Local-government financing vehicles need to repay a record amount of debt this year, prompting Moody’s Investors Service to warn Premier Li Keqiang may set an example by allowing China’s first onshore bond default.
Some 127 billion yuan ($21 billion) of so-called LGFV notes expire in the second half, according to Everbright Securities Co., the most in its data going back to 2000 and more than double the 62.7 billion yuan that matured in the first six months. The yield premium over top-rated notes for one-year AA debt, the most common rating for LGFVs, widened to 67 basis points yesterday, the highest level since Jan. 16, Chinabond data show. The comparable gap in India is 47.
“With bonds approaching maturity, the weaker ones will have some problems as cash flows that they generate are very weak,” said Christine Kuo, a Moody’s analyst in Hong Kong. “I wouldn’t rule out the possibility of the government showcasing some companies to go under.”
Refinancing will be a challenge after corporate bond sales slumped to a two-year low in the second quarter and policy makers cracked down on shadow banking activities that bypass regulatory limits on lending. Premier Li is seeking to shift the focus of the world’s second-largest economy away from government-led investment and China this month cut taxes for small businesses and eased controls on bank lending rates.
Next year, 208.8 billion yuan of LGFV debt comes due, up 10 percent from this year and 122 percent than in 2012, according to Shanghai-based Everbright. Guotai Junan Securities Co., which uses a different classification system, estimates a record 160 billion yuan of the debt matures both this year and next, up from 110 billion yuan in 2012.
The investment arms in the city of Ordos, Inner Mongolia have amassed 240 billion yuan of debt and some district governments there are struggling to repay debt and pay workers, according to a magazine published by the Xinhua News Agency this month.
Local governments set up more than 10,000 LGFVs to fund the construction of roads, sewage plants and subways after they were barred from directly issuing bonds under a 1994 budget law. A 4 trillion yuan stimulus plan during the 2008-09 financial crisis swelled loans to the companies, which they have been rolling over or refinancing with new note sales.
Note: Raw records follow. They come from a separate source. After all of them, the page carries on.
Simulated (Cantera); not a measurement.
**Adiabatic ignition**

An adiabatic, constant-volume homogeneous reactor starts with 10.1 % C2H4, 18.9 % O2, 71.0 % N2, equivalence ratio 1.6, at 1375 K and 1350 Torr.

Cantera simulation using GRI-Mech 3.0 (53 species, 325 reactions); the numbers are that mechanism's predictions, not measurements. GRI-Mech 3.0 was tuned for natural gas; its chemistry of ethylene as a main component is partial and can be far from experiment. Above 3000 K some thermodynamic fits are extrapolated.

LGFVs may hold more than 20 trillion yuan of debt, former Finance Minister Xiang Huaicheng said in April. That’s double the figure given by the National Audit Office in 2011. The government must be on “high alert” to the dangers of their rising borrowings, Vice Finance Minister Zhu Guangyao warned on July 5, after central bank Governor Zhou Xiaochuan said in March that about 20 percent of the debt is risky.
The yield on one-year securities rated AA surged 112 basis points last month in an interbank cash squeeze, the most on record, to 5.54 percent and was 5.59 percent yesterday. The benchmark one-year treasury yield increased three basis points this month to 3.51 percent after a 61 basis-point jump in June.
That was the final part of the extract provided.